"One morning I woke up in Dharamsala to the beautiful view and I don't know what it was exactly but I knew now was the right time," Watson said. "I've really enjoyed my time being back in the Australian squad. But it is quite different; none of the other guys I played with growing up are here anymore. I've made the right decision. I couldn't really see the light with the all the injuries I had", he said announcing his retirement.
In his illustrious 14 years of career he had played alongside Australian legends such as Ricky Ponting, Shane Warne and Adam Gilchrist and he added that he misses them.

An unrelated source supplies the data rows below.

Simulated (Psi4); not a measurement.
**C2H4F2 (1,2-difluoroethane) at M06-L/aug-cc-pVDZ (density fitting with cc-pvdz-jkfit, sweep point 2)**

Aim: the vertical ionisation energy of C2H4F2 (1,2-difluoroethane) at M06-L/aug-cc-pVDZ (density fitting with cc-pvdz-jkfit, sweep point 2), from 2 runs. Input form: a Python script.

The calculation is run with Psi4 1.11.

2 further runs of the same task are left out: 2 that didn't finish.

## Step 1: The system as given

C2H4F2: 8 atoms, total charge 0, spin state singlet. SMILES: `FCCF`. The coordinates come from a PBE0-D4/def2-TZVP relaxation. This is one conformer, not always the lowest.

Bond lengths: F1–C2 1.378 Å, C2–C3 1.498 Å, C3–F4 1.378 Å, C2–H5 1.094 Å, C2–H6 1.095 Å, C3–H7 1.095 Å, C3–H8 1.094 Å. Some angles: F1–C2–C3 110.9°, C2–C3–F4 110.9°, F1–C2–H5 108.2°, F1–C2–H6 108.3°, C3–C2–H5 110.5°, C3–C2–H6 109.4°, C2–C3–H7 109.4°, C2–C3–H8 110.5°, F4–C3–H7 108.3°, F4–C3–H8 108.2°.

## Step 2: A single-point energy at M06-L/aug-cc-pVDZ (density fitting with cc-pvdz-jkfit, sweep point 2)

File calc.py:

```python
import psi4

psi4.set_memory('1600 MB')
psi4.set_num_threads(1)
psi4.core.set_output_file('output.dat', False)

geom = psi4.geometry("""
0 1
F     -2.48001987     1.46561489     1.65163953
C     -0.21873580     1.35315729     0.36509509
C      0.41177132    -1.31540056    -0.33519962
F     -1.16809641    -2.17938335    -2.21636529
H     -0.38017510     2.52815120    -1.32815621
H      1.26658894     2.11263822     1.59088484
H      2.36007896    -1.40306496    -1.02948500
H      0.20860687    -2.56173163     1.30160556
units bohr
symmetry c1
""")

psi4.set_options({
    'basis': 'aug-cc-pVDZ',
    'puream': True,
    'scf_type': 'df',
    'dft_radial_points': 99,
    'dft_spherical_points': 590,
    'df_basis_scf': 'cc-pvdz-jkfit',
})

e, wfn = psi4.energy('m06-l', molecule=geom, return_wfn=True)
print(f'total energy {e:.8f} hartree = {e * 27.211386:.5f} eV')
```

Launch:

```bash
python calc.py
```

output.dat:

Watson, 34, has played 339 competitive matches in all forms of the game, including 59 tests, 190 One Day Internationals and 52 T20s and was number one all-rounder in the T20 ranking for two years. Watson is one of only seven men in history to have achieved the double of 10,000 runs and 250 wickets in international cricket across all three formats.
Over the past two decades Watson has been a formidable cricketer. In his youth, he was quite a fast bowler; and can always hit the ball as hard as any batsman.
He was precisely clean with striking his bat and his bowling was accurate and could swing the ball when conditions suited. Shane Watson will always be remembered for holding the Australian record for the highest ODI score: his unbeaten 185 against Bangladesh in Dhaka in 2011. He will finish with for 5,757 runs at 40.54, and 168 wickets at 31.79to his name in the ODI. Yet throughout it all he has been a curiously vulnerable cricketer, career hit with few injuries.
Though Watson will continue to play for his domestic side Sydney Thunder, he will also play for Royal Challengers Bangalore and Islamabad United in the Indian Premier League (IPL) and Pakistan Super Leagues (PSL) respectively.